On Sun, 5 Feb 2012, Daniel Stenberg wrote:
I think I've identified a pattern to the failures and a potential cause. If
you find a moment to chat on IRC I could use some help with a couple of
questions.
If there are others interested in this work, me and Alexander had a go at his
problem yesterday and together we managed to identify the problem and come up
with a fix for it. The attached 0001*patch is that fix.
I identified the same basic flaw in the sftp_write() code path and wrote up a
patch for that as well, as can be seen in the attached 0002*patch.

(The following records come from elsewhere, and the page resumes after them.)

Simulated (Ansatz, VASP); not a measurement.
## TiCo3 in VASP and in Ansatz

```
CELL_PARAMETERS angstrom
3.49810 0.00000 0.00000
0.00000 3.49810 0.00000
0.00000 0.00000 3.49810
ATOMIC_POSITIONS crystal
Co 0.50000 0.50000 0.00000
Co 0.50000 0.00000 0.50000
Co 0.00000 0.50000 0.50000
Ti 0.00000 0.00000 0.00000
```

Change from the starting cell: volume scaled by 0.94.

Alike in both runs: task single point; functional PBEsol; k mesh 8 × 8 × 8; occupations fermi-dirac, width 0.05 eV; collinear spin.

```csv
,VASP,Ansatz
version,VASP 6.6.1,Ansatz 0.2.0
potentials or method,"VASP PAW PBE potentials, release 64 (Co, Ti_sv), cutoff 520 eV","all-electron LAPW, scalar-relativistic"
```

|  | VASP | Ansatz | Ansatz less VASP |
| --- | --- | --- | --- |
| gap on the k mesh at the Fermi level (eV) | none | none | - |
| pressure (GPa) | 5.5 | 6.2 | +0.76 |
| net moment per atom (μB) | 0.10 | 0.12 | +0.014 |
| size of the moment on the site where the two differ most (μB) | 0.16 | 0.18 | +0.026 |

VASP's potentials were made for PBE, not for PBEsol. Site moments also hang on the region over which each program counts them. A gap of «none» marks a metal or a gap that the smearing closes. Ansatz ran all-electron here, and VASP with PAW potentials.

I'm interested in feedback on both how they work in reality but also on the
actual technical subtleties.
I am especially aware that this logic needs better comments/documentation to
make us less likely to re-introduce similar problems again in the future!
--
/ daniel.haxx.se
From 446c6d3fdfccb6cf310f0314b10f03569c519da3 Mon Sep 17 00:00:00 2001
From: Daniel Stenberg <dan...@haxx.se>
Date: Mon, 6 Feb 2012 23:27:12 +0100
Subject: [PATCH 1/2] sftp_read: avoid data *and* EAGAIN
Whenever we have data and is about to call a function that *MAY* return
EAGAIN we must return the data now and wait to get called again. Our API
only allows data *or* EAGAIN and we must never try to get both.
---
src/sftp.c | 48 +++++++++++++++++++++++++++---------------------
1 files changed, 27 insertions(+), 21 deletions(-)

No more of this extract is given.